Amazon RedShift vs RedShift Spectrum vs Amazon EMR - A comparison - AWS Certification


Let’s get a quick overview of the big data options in AWS - Amazon RedShift vs RedShift Spectrum vs Amazon EMR. We will look at important certification questions regarding Amazon RedShift vs RedShift Spectrum vs Amazon EMR.

You will learn

  • What are big data options in AWS?
  • How do you choose - Amazon RedShift vs RedShift Spectrum vs Amazon EMR?
  • Comparison - Amazon RedShift vs RedShift Spectrum vs Amazon EMR

Table of Contents

AWS Certification - 25 PDF Cheat Sheets + Free Course

Each cheat sheet contains:

  • FAQs and Tutorials with 5-20 slides
  • Notes to quickly review and prepare for certification exam
  • Certification Exam Tips
  • Certification and Interview Scenario Questions
Download

Amazon Redshift

Redshift is a relational database ( tables and relationships).
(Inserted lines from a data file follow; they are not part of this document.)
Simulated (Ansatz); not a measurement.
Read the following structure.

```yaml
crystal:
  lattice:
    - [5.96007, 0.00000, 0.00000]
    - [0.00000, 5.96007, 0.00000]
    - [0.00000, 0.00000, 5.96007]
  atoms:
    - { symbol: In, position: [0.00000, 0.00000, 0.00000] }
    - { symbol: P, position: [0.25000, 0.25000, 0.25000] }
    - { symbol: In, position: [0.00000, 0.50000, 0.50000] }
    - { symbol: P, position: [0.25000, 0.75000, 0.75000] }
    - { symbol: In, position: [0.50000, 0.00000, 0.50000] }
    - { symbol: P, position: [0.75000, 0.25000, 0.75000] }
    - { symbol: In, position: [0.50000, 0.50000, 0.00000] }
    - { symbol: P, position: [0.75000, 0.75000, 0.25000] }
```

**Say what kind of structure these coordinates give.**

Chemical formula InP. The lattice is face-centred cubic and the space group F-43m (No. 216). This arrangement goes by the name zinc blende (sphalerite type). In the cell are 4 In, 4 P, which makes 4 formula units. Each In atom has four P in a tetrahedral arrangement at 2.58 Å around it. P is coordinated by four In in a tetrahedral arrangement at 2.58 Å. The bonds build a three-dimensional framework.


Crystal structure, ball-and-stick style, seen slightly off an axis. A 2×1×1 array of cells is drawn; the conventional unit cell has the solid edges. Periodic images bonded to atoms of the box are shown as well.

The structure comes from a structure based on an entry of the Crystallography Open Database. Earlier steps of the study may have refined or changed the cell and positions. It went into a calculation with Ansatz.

What is the need for another relational database?

RDS is optimized for online transaction processing. It is optimized to provide a balance between both reads and write operations. OLAP workloads have exponentially larger reads on the databases compared to writes.

The questions are:

  • Can we use a different approach to design the database?
  • How about creating a cluster and splitting the execution of the same query across several nodes?

Redshift is a petabyte-scale distributed data ware house based on PostgreSQL

Three important characteristics of Redshift:

  • Massively parallel processing (MPP) - storage and processing can be split across multiple nodes
  • Columnar data storage
  • High data compression

Amazon Redshift Spectrum

Amazon Redshift Spectrum helps you run SQL queries against datasets in Amazon S3. It does need for any intermediate data stores.

Here are some of the important characteristics:

  • Auto scales based on your queries
  • Scale storage and compute independently
  • Metadata defined in Amazon Redshift
    • Avro, CSV, Ion, JSON, ORC, Parquet formats supported
  • Eliminate expensive data transfers from S3 to data warehousing solutions (Cost effective)
  • Integrates with Amazon Athena
  • Query against Amazon EMR (as well)

Amazon EMR - Elastic MapReduce

Amazon EMR is a managed Hadoop service with high availability and durability.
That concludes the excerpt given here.